When I first began learning aikido, a modern Japanese martial art, many Japanese words were used to express various training concepts. One word I heard used regularly was the word “ukemi.” According to martial artist and author Dave Lowry, “In grappling bugei, the methods of falling safely are collectively called ukemi, the ‘receiving body.’” Falling safely is only one cursory aspect of ukemi. While it took some time to understand exactly what ukemi meant on the surface, it took significantly longer to understand the deeper implications of the concept.
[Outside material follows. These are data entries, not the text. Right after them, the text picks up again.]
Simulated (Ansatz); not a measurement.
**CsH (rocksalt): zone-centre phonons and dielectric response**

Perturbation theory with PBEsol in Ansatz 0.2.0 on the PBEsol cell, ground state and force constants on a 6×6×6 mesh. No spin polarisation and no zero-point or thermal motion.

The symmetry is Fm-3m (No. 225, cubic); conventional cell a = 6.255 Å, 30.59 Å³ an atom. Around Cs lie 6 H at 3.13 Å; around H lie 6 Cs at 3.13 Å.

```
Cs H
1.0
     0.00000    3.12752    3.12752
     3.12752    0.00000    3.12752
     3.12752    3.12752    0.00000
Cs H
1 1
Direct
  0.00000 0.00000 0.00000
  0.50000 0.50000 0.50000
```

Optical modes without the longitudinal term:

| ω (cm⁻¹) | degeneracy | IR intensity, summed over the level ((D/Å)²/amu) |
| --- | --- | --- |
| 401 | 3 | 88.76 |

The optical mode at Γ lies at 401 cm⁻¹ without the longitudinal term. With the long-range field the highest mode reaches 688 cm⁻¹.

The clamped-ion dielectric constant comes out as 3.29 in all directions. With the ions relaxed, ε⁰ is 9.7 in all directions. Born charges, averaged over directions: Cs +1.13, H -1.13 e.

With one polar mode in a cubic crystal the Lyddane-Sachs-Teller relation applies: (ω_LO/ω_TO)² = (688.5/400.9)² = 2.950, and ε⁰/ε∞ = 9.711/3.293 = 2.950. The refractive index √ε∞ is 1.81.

In many martial artists’ minds, ukemi is simply the method used to fall down in such a way as to not hurt oneself. For many years this was my own limited understanding of the ukemi as well. The skill was a useful tool, it kept one safe in the dojo, and saved me from more than one damaging fall on concrete as well, yet that was as far as my understanding went.
To be fair, this limited understanding is valuable in and of itself. Learning to fall properly is probably the most valuable skill one will ever learn in an aikido or judo dojo. Most people live their whole adult lives without ever getting into a fight, yet everyone falls down at some point. Either you trip over an unseen object or slip on ice, but it is inevitable that you will fall. Knowing how to do it safely, having the muscle memory to relax and not brace against the immanent impact is a skill worth having for anyone. That being said this is just the beginning of what ukemi truly is.
My understanding of ukemi was changed by a phrase that came from one the people who have had the greatest influence on my martial arts journey, Ellis Amdur. He repeatedly said during training that, “ukemi is where you learn to fight.” This seems like a complete paradox, and it certainly was to me the first time I heard it. Falling down, or the losing side of an aikido or judo technique is where a person really learns to fight. Really?! This notion is antithetical to a new student who feels the power of a locking or throwing technique. However after many years of contemplating this phrase, I began to see, or rather feel and understand its essential teaching.
On the surface, the act of receiving a technique toughens, strengthens, and stretches the practitioner, turning their body into an object that is akin to a tire: tough, pliable, strong, and resilient. At a deeper level however, ukemi through repetitions of being put in the most awkward of positions through various techniques, allows the practitioner to feel what is happening to him/her, to know the consequences of being put in compromising positions and learn how to extricate oneself from those dangerous places.
While learning the art of the “receiving body” is a process one can think about, it truly is something that the body must learn through repeated exposure. Only then can a grappler learn that a particular lock or choke is not completely inescapable. In addition, through being locked, choked, and turned into a human pretzel again and again, a practitioner’s body learns the early warning signs of an attack or technique. You learn to instantly know the moment before your balance is taken, or the moment a choke or joint lock is becoming a serious danger, which buys you valuable time through which to counter a technique.
Ukemi is usually one of the first teachings one receives as a beginning student who enters an aikido or judo dojo. In many of the koryu (old style Japanese martial arts) the secrets of the arts were often hidden in the very first technique that a student learns. One of the greatest secrets of learning to fight, in a grappling style of martial arts, is in its receiving techniques, wherein one appears to lose.
 Dave Lowry. Sword and Brush: The Spirit of the Martial Arts (Boston, MA: Shambhala Publications, Inc., 1995), 81.